4

I am trying out below example to understand unapply,

class Emp(name: String, age: Int)

object Emp {
  def apply(name: String, age: Int): Emp = new Emp(name, age)

  def unapply(emp: Emp): Option[(String, Int)] = Some(emp.name, emp.age)
}

Unfortunately, it fails with compilation error Cannot resolve symbol name, Cannot resolve symbol age.

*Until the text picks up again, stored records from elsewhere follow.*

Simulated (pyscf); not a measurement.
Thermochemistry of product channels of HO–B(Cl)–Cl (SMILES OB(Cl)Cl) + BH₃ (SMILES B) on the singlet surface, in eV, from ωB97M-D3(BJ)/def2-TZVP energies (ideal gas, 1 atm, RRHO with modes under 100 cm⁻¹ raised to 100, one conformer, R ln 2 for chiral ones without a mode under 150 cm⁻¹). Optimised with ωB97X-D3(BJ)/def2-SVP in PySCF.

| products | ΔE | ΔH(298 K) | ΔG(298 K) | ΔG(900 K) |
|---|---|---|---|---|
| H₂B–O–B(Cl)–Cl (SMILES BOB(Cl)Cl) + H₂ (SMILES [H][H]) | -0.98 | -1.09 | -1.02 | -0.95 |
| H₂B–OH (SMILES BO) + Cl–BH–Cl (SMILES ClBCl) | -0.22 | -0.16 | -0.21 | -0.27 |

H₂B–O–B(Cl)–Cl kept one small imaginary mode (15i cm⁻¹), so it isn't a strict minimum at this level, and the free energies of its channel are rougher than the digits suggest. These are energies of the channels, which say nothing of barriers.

Whereas, when i declare Emp as case class, it works prefectly fine without any compilation error.

Can someone please explain reason behind this?

Note: scalaVersion- 2.12.7

mukesh210
  • 2,792
  • 2
  • 19
  • 41

1 Answers1

5

the error tell you, that scala can't see the properties in class Emp. in order to expose them, you need smth like this (more on this in here):

class Emp(val name: String, val age: Int)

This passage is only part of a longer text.